India will invest billions of dollars in setting up industries — ranging from aluminum smelter to urea plants — in Iran’s Chabahar free trade zone after it signed a pact to operate a strategic port on the Persian Gulf nation’s southern coast.
The inking of commercial contract to build and run the strategic port of Chabahar will help India gain a foothold in Iran and win access to Afghanistan, Russia and Europe, thus circumventing Pakistan, Road Transport, Highways and Shipping Minister Nitin Gadkari told PTI here.
“The distance between Kandla and the Chabahar port is less than the distance between New Delhi and Mumbai, and so what this agreement does is to enable us quick movement of goods first to Iran and then onwards to Afghanistan and Russia through a new rail and road link,” he explained.

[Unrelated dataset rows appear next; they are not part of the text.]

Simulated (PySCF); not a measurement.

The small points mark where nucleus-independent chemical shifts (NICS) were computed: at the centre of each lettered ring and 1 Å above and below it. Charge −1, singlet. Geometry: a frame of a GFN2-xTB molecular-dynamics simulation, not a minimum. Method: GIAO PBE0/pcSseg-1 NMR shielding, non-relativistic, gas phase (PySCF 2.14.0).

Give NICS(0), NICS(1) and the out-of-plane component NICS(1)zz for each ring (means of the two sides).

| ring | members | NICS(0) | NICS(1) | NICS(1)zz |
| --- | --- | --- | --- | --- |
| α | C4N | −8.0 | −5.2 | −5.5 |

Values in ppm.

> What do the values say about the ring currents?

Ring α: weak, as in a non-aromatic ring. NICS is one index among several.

Over Rs 1 lakh crore investment can happen in Chabahar free trade zone,” he said.
Prime Minister Narendra Modi arrived here on Sunday on a two-day visit seeking to further cement Indo-Iranian ties and explore avenues to bolster trade in a big way in the wake of lifting of sanctions against Iran.
Iran, Gadkari said, has cheap natural gas and power that Indian firms are keen to tap to build a 0.5-million tonne aluminium smelter plant as well as urea manufacturing units.
“We spend Rs 45,000 crore annually on urea subsidy, and if we can manufacture it in the Chabahar free trade zone and move it through the port to Kandla and onward to hinterland, we can save that amount,” he said.
Gadkari said Nalco will set up the aluminium smelter while private and co-operative fertiliser firms are keen to build urea plants provided they get gas at less than $2 per mmBtu.
Railway PSU IRCON will build a rail line at Chabahar to move goods right up to Afghanistan, he said.
Gadkari said India Ports Global Pvt, a joint venture of the Jawaharlal Nehru Port Trust and the Kandla Port Trust, will invest $85 million in developing two container berths with a length of 640 metres and three multi cargo berths.
The Indian consortium has signed the port pact with Aria Banader Iranian.
“The contract is for 10 years and can be extended. We will take 18 months to complete phase one of the construction,” he said, adding that first two years of the contract are grace period where India doesn’t have to guarantee any cargo.